THE BEST OF ENEMIES is a timely drama starring Academy Award® nominee Taraji P. Henson (Hidden Figures) and Academy Award® winner Sam Rockwell (Three Billboards Outside Ebbing, Missouri).
Based on a true story, THE BEST OF ENEMIES centers on the unlikely relationship between Ann Atwater (Henson), an outspoken civil rights activist, and C.P. Ellis (Rockwell), a local Ku Klux Klan leader who reluctantly co-chaired a community summit, battling over the desegregation of schools in Durham, North Carolina during the racially-charged summer of 1971. The incredible events that unfolded would change Durham and the lives of Atwater and Ellis forever.
In 1971, Ann Atwater and C.P. Ellis were well-known residents of Durham, North Carolina, but certainly not a pair you’d expect to see together.
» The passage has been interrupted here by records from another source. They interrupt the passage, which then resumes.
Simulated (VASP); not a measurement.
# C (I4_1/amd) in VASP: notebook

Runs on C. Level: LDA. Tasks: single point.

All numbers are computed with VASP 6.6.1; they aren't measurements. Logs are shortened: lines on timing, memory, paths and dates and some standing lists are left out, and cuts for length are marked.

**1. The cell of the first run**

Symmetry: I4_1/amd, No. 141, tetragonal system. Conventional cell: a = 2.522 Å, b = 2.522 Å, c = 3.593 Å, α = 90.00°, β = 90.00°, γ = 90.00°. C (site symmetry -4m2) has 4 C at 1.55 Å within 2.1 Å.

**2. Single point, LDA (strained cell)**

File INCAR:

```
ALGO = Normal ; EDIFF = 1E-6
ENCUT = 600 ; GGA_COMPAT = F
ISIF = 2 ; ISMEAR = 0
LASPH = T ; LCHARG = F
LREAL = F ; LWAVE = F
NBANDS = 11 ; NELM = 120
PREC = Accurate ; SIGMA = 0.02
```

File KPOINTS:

Ann Atwater (TARAJI P. HENSON), 32, was a single mother, raising her daughters in East Durham. Brazen slumlords, firetrap schools and do-nothing local officials were daily facts of life, but Ann fought back as a grass roots activist at Operation Breakthrough. Roughhouse Annie, as some called her, was a blessing to her neighbors, and a threat to her foes.
C.P. Ellis (SAM ROCKWELL), age 44, eked out a living at a tiny East Durham gas station. He owned the place, but in Durham he’d always be a “linthead” – poor white trash – just like his millhand dad, and his own four kids. C.P. joined the KKK because he wanted to belong. They listened when C.P. spoke, and by 1971, he’d become their voice as Durham’s Exalted Cyclops of the Ku Klux Klan.
The idea of Ann and C.P. ever exchanging a civil word was close to unthinkable. But in writerdirector ROBIN BISSELL’s THE BEST OF ENEMIES, a dramatic feature film inspired by true events, these two bitter rivals are forced to start talking to resolve a crisis in their dangerously divided city.
Despite the Supreme Court’s landmark Brown v. Board of Education ruling in 1954, Durham’s public schools were still segregated in 1971, and when fire struck a black neighborhood school, the city decided those students would have to finish the year at the damaged building. Better that, they said, than over-crowding the kids at the white school. With elections coming up, Councilman Carvie Oldham (BRUCE McGILL) and Garland Keith (NICK SEARCY) of the White Citizens Council were not about to rock the boat. But that boat completely changed course when Bill Riddick (BABOU CEESAY) was brought on board to resolve Durham’s escalating crisis with a charrette.